Batman movies don’t kill. But they’re friendly to the concept.

David Dobbs writes: We don’t know what led Holmes to do this, whether he was, to use David Eagleman’s distinction, psychotic or psychopathic or something else altogether. But unlike Anthony Lane and many other commenters, I don’t think we can give the movies a free ride here by saying they had nothing to do with it and just provided a stage. They gave this actor his lines and stage directions.

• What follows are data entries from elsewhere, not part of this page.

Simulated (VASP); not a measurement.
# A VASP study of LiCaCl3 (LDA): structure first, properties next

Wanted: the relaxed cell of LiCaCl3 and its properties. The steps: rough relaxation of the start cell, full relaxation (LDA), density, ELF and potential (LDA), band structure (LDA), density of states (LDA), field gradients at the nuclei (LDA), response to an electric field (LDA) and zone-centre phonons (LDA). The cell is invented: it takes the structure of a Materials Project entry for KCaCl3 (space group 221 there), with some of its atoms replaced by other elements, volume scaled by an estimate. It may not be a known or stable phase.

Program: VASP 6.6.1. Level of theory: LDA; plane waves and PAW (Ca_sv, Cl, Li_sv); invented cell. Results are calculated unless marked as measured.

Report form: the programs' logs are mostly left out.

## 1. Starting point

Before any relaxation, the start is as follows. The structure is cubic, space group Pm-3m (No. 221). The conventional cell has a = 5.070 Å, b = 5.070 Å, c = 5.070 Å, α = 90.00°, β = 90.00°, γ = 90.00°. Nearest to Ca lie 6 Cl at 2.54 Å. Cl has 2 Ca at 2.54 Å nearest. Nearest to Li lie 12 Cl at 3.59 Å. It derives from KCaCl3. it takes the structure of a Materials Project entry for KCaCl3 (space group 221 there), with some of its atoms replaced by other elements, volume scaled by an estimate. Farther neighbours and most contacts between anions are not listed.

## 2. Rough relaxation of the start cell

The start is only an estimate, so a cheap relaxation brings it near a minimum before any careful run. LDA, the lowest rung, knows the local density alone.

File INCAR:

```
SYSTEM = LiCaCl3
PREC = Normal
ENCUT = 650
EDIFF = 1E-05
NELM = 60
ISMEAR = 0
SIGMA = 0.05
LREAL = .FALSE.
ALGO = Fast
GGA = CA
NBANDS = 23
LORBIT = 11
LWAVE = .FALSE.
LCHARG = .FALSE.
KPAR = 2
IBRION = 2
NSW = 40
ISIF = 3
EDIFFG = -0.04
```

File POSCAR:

I’m not saying the movies made Holmes crazy or psychopathic or some such. But the movies are a enormous, constant, heavily influential part of an American culture that fetishizes violence and glamorizes, to the point of ten-year wars, a militarized, let-it-rain approach to conflict resolution. And culture shapes the expression of mental dysfunction — just as it does other traits. This is why, say, relatively ‘simple’ schizophrenia — not the paranoid sort — takes very different forms in Western and some Eastern cultures. On an even simpler level, this is why competitive athleticism is more likely to express itself as football (the real kind) in Britain but as basketball in the U.S. Culture shapes the expression of behavioral traits. The traits don’t rise inherent as an urge to play basketball or a plan to shoot up a Batman movie. A long conversation between the trait and the surrounding culture shape those expressions. Culture gives the impulse form and direction.